Shell Seekers (Pilcher)

The Shell Seekers 
Rosamunde Pilcher, 1987
Random House
544 pp.
ISBN-13: 9780312961329


Summary 
Set in London and Cornwall from World War II to present, The Shell Seekers tells the story of the Keeling family, and of the passions and heartbreak that have held them together for three generations. The family centers around Penelope, and it is her love, courage, and sense of values that determine the course of all their lives, Deftly shifting back and forth in time, each chapter centers on one of the principal players in the family's history.
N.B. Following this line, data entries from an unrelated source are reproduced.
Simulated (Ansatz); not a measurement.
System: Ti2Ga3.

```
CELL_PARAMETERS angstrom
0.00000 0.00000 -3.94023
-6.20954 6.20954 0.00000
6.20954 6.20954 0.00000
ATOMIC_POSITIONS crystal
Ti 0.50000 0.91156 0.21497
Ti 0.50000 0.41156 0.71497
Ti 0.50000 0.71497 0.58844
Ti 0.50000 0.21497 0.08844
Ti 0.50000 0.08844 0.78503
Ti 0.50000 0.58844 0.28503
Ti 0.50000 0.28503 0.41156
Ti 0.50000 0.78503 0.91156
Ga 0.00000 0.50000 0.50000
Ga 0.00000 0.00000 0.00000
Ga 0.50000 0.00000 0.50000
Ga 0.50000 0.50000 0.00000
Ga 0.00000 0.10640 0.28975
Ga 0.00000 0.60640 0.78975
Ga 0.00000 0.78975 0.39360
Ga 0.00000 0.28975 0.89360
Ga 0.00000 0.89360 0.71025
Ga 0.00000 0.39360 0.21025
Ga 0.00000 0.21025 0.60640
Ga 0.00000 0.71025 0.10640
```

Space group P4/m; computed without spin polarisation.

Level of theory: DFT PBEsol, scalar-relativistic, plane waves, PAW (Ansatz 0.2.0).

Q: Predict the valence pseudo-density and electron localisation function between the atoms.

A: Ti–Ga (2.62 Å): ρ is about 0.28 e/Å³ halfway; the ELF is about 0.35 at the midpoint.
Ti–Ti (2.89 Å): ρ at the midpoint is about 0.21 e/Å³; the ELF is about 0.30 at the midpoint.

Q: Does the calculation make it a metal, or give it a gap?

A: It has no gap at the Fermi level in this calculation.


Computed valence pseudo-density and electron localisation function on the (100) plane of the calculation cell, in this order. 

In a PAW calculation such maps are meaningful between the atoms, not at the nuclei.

The unifying thread is an oil painting entitled "The Shell Seekers," done by Penelope's father. It is this painting that symbolizes to Penelope the ties between the generations. But it is the fate of this painting that just may tear the family apart. (From the publisher.)



Author Bio 
Aka—Jane Fraser
Birth—September 22, 1924
Where—Lelant, Cornwall, England, UK
Education—Miss Kerr-Sanders Secretarial College
Currently—Invergowrie by Dundee, Scotland, UK


Prior to the phenomenal success of The Shell Seekers, Rosamunde Pilcher enjoyed a long and distinguished career as a novelist and short-story writer, but it was with this novel that she found herself embraced by readers around the globe. She is now internationally recognized as one of the most-loved storytellers of our time and has gone on to write the celebrated bestselling novels Coming Home and September. She lives with her husband Graham and their dog Daisy in Perthshire, Scotland. (From the publisher.)

More
Rosamunde Pilcher was born in Lelant, Cornwall on September 22, 1924. She attended St. Clare's Polwithen and Howell's School Llandaff before going on to Miss Kerr-Sanders' Secretarial College. She began writing for herself when she was seven, and published her first short story when she was only 18.

From 1943 through 1946, Pilcher served with the Women's Naval Service. On December 7, 1946 she married Graham Hope Pilcher. They moved to Dundee, Scotland, where she still lives today. Besides being a housewife and mother of four children, she wrote short stories and love stories for women's magazines at her kitchen table using the pen name Jane Fraser.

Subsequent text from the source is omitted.